Even though he does not appear to have questioned the genuineness of her letter, Kirkcaldy urged that it did not free them from the obligation contracted by them towards the Queen. In spite of it, she had, in actual fact, abandoned the Earl; and that she should give him a few fair words was, he said, no wonder. He expressed his own conviction that ‘if she were discreetly handled, and humbly admonished what inconveniences that man had brought upon her, she would by degrees be brought not only to leave him, but ere long to detest him; and therefore he advised to deal gently with her.’

To Sir William’s earnest remonstrances, the Lords replied that ‘it stood them upon their lives and lands; and that therefore, in the meantime, they behoved to secure her; and when that time came that she should be known to abandon and detest Earl Bothwell, it would be then time to reason upon the matter.’ Their arguments did not, however, satisfy him, and ‘had it not been for the letter, he had instantly left them.’

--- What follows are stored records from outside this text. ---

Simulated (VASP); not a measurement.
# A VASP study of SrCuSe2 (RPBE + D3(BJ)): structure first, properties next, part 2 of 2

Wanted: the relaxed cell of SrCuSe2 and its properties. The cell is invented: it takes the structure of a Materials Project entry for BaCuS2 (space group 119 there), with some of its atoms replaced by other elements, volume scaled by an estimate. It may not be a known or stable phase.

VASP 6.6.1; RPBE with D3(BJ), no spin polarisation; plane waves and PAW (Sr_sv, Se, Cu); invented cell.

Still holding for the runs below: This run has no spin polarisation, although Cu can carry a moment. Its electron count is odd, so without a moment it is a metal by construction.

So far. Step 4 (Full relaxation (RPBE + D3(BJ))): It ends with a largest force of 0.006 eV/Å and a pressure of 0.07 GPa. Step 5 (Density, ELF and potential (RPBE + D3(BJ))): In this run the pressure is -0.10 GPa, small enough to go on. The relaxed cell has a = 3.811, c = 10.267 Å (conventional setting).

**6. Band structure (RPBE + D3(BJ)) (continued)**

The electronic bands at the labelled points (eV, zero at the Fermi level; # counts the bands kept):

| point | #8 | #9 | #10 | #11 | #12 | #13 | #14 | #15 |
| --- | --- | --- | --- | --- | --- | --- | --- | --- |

In the meantime, Mary had written to the Laird of Grange, complaining of the harsh treatment to which she had been subjected, and protesting against the breach of faith of which she was the victim. His answer was to the effect that he himself had already reproached the Lords with their conduct towards her, but that they had shown him a letter of hers to the Earl of Bothwell, in which ‘Among many other fair and comfortable words,’ she promised never to abandon or forget him. ‘That,’ he said, ‘had stopped his mouth.’ He went on to express his wonder that her Majesty could consider herself wedded to a man who had but recently married another woman, and deserted her without any just ground. He besought her ‘to put him clean out of mind, seeing otherwise she could never get the love or respect of her subjects, nor have that obedience paid her, which otherwise she might expect;’ and he added ‘many other loving and humble admonitions, which made her bitterly to weep; for she could not do that so hastily, which process of time might have accomplished.’

Judging that the most practical means of destroying Bothwell’s influence would be to get possession of his person – a measure which had been strangely and, indeed, suspiciously neglected at Carberry – and to bring him to justice, Sir William readily accepted the command of an expedition having for its object the capture of the Earl. After Carberry, the Duke of Orkney had betaken himself to his dukedom, which had not yet seen its new master. Having met with a very hostile reception at the hands of Gilbert Balfour, the keeper of Kirkwall, he went over to Shetland, where the more friendly bailiff, Olaf Sinclair, supplied him with provisions. The two vessels with which he had come from the south being but small, he got possession of two Hanseatic ships, the Pelican and the Breame. After forcibly seizing them and casting out their cargoes on the shore, as Geert Hemelingk related, he had obliged the two German skippers to sign a contract, so as to give his act of violence the appearance of a legitimate transaction, and had begun a piratical cruise amongst the islands. He was reported to have killed the Bishop of Orkney’s son and put all his servants out of the castle.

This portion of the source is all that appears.